Re: [PATCH] sched: Further restrict the preemption modes
From: Sebastian Andrzej Siewior
Date: Fri Jun 05 2026 - 06:56:27 EST
On 2026-06-05 11:43:24 [+0100], Ciunas Bennett wrote:
…
> Quick refresh:
> Workload: uperf sending TCP data between two VMs (client and server), each configured with a single vhost queue (min vhost ques for testing)
> Issue: With lazy preemption as the default preemption mode where previously it was full preemption, there is a significant drop in performance for this workload
>
> Simplification of the issue
> We have two tasks:
>
> TaskA produces data
> TaskB consumes the data produced by TaskA
>
> Notification path: TaskA informs TaskB that new data is available by
> adding a new item to a workqueue. This triggers a kworker which runs
> and notifies TaskB.
>
> Issue
> TaskA is configured to use schedule_work(). Internally, schedule_work() uses system_percpu_wq, which is configured as:
> <WQ_PERCPU = 1 << 8, /* bound to a specific cpu */>
>
> This means the workqueue item will be woken up and executed on the same CPU that queued the work.

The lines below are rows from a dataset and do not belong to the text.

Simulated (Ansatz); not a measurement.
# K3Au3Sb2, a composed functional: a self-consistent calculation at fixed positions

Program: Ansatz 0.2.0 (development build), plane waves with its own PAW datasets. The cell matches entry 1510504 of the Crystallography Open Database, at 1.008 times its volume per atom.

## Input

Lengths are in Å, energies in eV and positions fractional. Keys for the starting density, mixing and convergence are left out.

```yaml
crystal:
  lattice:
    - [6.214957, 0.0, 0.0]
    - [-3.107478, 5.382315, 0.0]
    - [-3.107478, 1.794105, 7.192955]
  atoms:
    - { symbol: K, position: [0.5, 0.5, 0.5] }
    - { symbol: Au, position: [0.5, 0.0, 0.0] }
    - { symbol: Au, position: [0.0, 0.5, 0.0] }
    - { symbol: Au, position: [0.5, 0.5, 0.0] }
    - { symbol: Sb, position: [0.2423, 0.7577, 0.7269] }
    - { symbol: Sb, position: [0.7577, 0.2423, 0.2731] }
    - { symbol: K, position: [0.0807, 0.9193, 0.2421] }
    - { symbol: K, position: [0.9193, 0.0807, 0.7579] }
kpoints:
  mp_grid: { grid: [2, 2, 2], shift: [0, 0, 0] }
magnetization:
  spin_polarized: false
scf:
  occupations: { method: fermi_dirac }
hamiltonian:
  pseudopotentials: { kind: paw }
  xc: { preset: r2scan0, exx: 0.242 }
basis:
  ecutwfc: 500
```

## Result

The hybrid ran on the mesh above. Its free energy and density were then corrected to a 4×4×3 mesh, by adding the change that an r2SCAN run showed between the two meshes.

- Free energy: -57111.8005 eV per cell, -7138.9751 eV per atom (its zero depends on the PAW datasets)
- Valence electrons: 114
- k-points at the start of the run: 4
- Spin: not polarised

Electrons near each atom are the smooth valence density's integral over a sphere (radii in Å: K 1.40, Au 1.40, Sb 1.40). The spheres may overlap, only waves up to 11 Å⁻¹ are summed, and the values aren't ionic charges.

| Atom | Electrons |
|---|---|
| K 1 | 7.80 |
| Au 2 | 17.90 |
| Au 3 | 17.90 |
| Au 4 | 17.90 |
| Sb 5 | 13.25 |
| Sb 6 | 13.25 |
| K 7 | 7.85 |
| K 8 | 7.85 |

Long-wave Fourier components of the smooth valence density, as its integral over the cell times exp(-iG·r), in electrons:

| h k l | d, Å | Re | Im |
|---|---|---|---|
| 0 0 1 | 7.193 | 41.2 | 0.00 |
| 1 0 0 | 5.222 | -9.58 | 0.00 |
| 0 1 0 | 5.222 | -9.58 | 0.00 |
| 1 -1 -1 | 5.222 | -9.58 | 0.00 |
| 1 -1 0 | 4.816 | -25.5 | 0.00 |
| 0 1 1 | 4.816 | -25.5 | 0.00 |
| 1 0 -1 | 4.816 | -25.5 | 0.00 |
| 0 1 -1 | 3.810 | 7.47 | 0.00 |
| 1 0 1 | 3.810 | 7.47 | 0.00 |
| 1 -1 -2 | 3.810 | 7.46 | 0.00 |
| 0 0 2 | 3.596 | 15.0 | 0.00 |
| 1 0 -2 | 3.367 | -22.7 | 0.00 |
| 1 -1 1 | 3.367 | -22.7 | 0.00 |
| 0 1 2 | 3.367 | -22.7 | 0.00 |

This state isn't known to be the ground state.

> If the task that queues the work (TaskA) is a long-running task with
> limited opportunities to call schedule(), then the kworker may be
> delayed significantly before it gets CPU time.
There is some work done by Marco to rework the API to explicitly state
if a per-CPU workqueue is mandatory _or_ if an CPU unbound workqueue can
be used instead. (Rather than having schedule_work() not knowing the
implications).
> In our scenario:
>
> TaskA continuously produces data
> There is no dependency requiring TaskA to yield due to TaskB
> As a result, TaskA can occupy the CPU for an entire tick before being preempted by the kworker
>
> Observed behavior
> This is exactly what we observe in practice:
>
> TaskB corresponds to the VM consuming data generated by our vhost task
> When running uperf, this behavior leads to a significant drop in throughput (Gb/s)
> The VM is unable to consume data in a timely manner
> When it is finally notified of new data, the delayed signaling introduces jitter
> This causes TCP issues, including retransmissions and out-of-order packets
>
> Results:
> |--------------+-----+------------------+------------------------|
> | preempt mode | Gbs | workqueue pool | kworker latency avg ms |
> |--------------+-----+------------------+------------------------|
> | full | ~50 | system_percpu_wq | 0.002 |
> | lazy | ~13 | system_percpu_wq | 0.721 |
> | lazy | ~50 | system_dfl_wq | 0.005 |
> |--------------+-----+------------------+------------------------|
>
> So I did some more testing and if I use a different workqueue pool the system_dfl_wq the TP was good again, as you can see in the results table.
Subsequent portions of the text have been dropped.